Big prime nets big profit

prime.bmpPosted on behalf of Amber Dance

What starts with 316, ends with 511, and has no factors besides itself and one?

The biggest prime number ever, that’s what.

Edson Smith of UCLA, in conjunction with the Great Internet Mersenne Prime Search (GIMPS) will share a $100,000 prize offered by the Electronics Frontier Foundation (EFF) for the first 10-million digit prime. One of the 75 computers Smith manages (Scientific American), running GIMPS’ free distributed computing software that utilizes processor downtime, discovered the number on 23 August, but it took three weeks to verify. It was a photo finish — Hans-Michael Elvenich of Langfelden, Germany, discovered another 10-million-digit prime just two weeks later. While Smith’s number clocked 12,978,189 digits, Elvenich’s was a puny 11,185,272 digits long.

Mersenne primes, which fit the equation 2^n -1, are the (relatively) easiest to prove prime because there’s a “simple” test for their primeness. The first four Mersennes, 3, 7, 31 and 127, were discovered BCE, and mathematicians have been adding to the list since the 15th Century. Computers speed up the process a bit—in its 12 years GIMPS has been running, it’s discovered a dozen Mersenne primes.


Smith’s number, with a record 12,978,189 digits, is 2^43,112,609 -1. Landon Curt Noll, who discovered his own pair of Mersenne primes as a high school student in the ‘70s, helpfully calculated how to say it (think: quattuormilliamilliatrecensexviginmilliaunsexagintillion).

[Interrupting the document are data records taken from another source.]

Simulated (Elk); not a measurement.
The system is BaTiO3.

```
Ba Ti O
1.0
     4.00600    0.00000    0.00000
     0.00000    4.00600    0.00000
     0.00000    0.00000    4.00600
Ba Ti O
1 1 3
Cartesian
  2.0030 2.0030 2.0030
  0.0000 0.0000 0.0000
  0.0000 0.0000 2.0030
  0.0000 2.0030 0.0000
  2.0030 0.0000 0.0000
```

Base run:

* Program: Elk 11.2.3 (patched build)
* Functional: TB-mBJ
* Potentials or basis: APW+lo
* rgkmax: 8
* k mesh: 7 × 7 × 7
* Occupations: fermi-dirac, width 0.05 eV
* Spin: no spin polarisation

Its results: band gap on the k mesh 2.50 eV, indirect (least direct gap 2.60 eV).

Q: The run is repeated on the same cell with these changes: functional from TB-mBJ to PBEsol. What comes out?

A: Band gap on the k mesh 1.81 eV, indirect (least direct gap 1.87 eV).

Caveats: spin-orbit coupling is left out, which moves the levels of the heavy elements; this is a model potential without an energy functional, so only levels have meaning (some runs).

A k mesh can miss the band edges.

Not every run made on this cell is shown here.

Smith simply hoped the prime project would get undergraduates interested in math, but it will also bring the university US$50,000. GIMPS will get $5,000 for expenses, donate $25,000 to charities, and distribute the remainder to recent discoverers of lesser primes. EFF hopes the prize {https://www.eff.org/awards/coop} will encourage cooperative computing. Prime numbers are useful in math and cryptography, but distributed computing allows anyone with a PC to join in scientific research, from the hunt for ET to number crunching for the Large Hadron Collider (symmetry).

Want to get in on the action? EFF will bestow $150,000 on whoever breaks the 100-million-digit barrier. Download the free GIMPS software — you have a one in 2,000,000 chance of winning! And soon you’ll be able to get 2^43,112,609 -1 in poster form — a decoration sure to dazzle.